Hello, @hellena-crainicu and All,
Before giving, in the second part of this post, the specific solution for @hellena-crainicu, here is a simple example to show you the difficulties I had to face !
Let’s start with this text :
---000000---DEF---
START---12345---6789---1111199999---DEF---STOP
---GHI---000
00000---
START---123---PQR---456---789STOP
---00000000---00---GHI---0000---
START987---AAA---654
---ZZZ---321---STOP
---0000---000000000
And let’s suppose that we want to rewrite all numbers, between the boundaries START and STOP, each on a new line
If, in addition, we want to add a line-break, after the START opening section, we need, from the generic regex, discussed before by @peterjones, to slightly modify this regex, as we search for two independent strings, simultaneously. It leads to the regex S/R :
(A) SEARCH (?sx-i)(?: (START) | (?!\A)\G ) (?: (?!STOP). )*? (\d+ (\R)? )

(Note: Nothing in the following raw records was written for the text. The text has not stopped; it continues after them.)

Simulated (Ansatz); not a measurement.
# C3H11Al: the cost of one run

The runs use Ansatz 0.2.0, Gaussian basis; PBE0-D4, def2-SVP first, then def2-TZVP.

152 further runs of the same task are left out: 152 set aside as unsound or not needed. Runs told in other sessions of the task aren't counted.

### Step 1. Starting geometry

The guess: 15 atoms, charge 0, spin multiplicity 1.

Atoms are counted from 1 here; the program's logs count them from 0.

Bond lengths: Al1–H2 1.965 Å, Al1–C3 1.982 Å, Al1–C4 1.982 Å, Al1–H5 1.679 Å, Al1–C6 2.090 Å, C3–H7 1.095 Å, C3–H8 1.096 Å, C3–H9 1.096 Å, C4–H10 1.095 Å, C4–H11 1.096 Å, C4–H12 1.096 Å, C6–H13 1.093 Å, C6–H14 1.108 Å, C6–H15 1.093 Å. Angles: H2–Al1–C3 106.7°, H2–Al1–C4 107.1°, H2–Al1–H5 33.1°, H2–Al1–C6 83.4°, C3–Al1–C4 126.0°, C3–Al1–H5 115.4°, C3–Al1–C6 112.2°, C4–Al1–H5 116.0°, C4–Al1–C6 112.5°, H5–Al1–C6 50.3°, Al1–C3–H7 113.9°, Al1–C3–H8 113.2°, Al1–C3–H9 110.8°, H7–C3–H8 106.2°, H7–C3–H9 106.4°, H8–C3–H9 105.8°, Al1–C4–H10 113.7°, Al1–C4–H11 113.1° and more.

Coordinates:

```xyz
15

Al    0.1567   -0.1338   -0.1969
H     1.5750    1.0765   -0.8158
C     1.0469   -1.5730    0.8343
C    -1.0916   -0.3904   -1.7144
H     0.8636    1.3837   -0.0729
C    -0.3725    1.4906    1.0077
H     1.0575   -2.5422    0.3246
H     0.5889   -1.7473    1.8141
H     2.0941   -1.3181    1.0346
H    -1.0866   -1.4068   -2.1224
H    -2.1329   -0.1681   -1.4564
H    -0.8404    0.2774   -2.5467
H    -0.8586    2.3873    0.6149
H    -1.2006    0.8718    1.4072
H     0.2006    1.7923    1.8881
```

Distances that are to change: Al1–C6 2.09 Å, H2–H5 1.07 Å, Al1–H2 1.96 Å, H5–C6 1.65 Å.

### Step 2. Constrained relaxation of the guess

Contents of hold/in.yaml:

(A) REPLACE (?1\1\r\n\r\n)\2(?3:\r\n)
and would change the initial text as :
---000000---DEF---
START
12345
6789
1111199999
---DEF---STOP
---GHI---000
00000---
START
123
456
789
STOP
---00000000---00---GHI---0000---
START
987
654
321
---STOP
---0000---000000000
As you can see :
The START boundary is clearly defined
The different numbers, located between START and STOP are correctly rewritten one per line and extra stuff is deleted
However, between the last number and the closing boundary STOP, some extra characters are still not deleted :-(
No problem, we may modify this S/R to include the search of STOP, too, within a non-capturing group, giving :
(B) SEARCH (?sx-i)(?: (START) | (?!\A)\G ) (?: (?!STOP). )*? (?: ( \d+ (\R)? ) | (STOP) )
(B) REPLACE (?1\1\r\n\r\n)(?2\2(?3:\r\n))(?4\r\n\4)
And we will take the opportunity to add a line-break, right before the closing section STOP
Thus, we obtain :
---000000---DEF---
START
12345
6789
1111199999
STOP000
00000
123
456
789
STOP00000000
00
0000
987
654
321
STOP0000
000000000
Unfortunately, it seems that the 0 digits are also processed like the other numbers, although they are not part of a START •••••STOP region :-((
Indeed, after matching some stuff ending with STOP, the search process restarts immediately and considers the following characters as we have specified the (?s) modifier ! So, how to tell the regex engine, to directly jump to the next START boundary ?
I had the idea to only search for the beginning of the STOP string, for instance the string ST and add a negative look-behind (?!OP), executed once only, after the START string or location of the previous match
So :
First, extra chars before STOP as well as ST are changed as the string \r\nST
Now, the regex engine is located right before the OP string of the word STOP. However, due to the look-ahead (?!OP), it must advance of one position in order that the condition (?!OP) is true. As this new match do not start where the previous match ends, the \G assertion forces the failure of the match attempt !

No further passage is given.